Teacher Academy program aims to provide much needed teachers in Mississippi

Teacher Academy program aims to provide much needed teachers in Mississippi
Program aims to build interest in education field
Program aims to build interest in education field. (PHoto source: WLOX)
Program aims to build interest in education field. (PHoto source: WLOX)

PEARL RIVER COUNTY, MS (WLOX) - Educators in Pearl River County are working to fix the current teacher shortage affecting Mississippi.

"Right now, our nation, not just Mississippi, but our nation is facing a teacher shortage," said Teacher Academy instructor Stacy Reese.

The Teacher Academy is a program in Pearl River County School District for juniors and seniors in high school to learn about the education field. Superintendent Alan Lumpkin believes this program will help build an interest in the field.

"There are scholarships available for teacher academy completers in our high school, so really it just kind of gets their interest involved in the profession and provides them with a transition into college to gain their education in teaching and their teaching certificates," said Lumpkin.

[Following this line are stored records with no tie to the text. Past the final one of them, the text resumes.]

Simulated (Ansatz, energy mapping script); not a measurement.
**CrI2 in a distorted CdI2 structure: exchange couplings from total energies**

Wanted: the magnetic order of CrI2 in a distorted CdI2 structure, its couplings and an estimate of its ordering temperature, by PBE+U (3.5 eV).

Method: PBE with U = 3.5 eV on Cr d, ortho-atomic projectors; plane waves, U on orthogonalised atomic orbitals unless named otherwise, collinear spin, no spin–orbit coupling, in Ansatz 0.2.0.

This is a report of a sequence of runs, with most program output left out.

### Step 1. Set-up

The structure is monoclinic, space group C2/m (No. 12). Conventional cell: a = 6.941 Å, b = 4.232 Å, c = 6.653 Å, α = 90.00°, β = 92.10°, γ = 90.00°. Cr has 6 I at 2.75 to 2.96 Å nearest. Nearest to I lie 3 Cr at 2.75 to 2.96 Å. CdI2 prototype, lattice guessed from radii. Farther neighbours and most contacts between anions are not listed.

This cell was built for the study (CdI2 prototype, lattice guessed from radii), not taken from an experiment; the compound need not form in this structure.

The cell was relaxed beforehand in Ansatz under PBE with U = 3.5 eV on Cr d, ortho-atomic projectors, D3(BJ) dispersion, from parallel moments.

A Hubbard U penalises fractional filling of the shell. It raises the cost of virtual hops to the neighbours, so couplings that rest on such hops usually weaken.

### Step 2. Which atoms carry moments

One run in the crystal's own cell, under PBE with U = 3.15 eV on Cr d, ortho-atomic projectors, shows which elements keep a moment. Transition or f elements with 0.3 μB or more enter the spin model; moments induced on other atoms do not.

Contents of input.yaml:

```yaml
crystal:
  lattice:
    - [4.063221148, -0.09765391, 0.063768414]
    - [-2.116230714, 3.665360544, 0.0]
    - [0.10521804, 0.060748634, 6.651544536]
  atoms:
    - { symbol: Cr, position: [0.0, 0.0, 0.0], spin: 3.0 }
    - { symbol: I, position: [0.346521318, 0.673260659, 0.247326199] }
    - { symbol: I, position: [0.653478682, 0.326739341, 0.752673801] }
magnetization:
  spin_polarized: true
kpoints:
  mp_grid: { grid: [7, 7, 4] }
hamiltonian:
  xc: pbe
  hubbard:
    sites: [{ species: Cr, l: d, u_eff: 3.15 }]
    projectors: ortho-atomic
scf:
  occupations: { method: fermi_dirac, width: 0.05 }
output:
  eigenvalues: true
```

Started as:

Those scholarships can be used at Pearl River Community College, where a new partnership with William Carey University will allow teaching students to complete their entire bachelor's degree at the Poplarville Campus. There are certain requirements, however. Participants have to agree to work in one of the three participating school districts: Pearl River County, Picayune, Poplarville if positions are available for a minimum of three years.

The partnership gives Teacher Academy students something to shoot for, and many who take part in the program have decided they would like to continue in college.

"Being able to help people out, and give back to my community, and not just have another job, just excites me," said junior Vincent Messina. "I can see the success of people that I have taught."

"Being in this class, they kind of treat you like you are already a teacher. So, everything that I'm going to be doing in the future is like second nature," said senior Meagan Stevens.

Reese sees the interest in the program and hopes to see it continue to grow in years to come.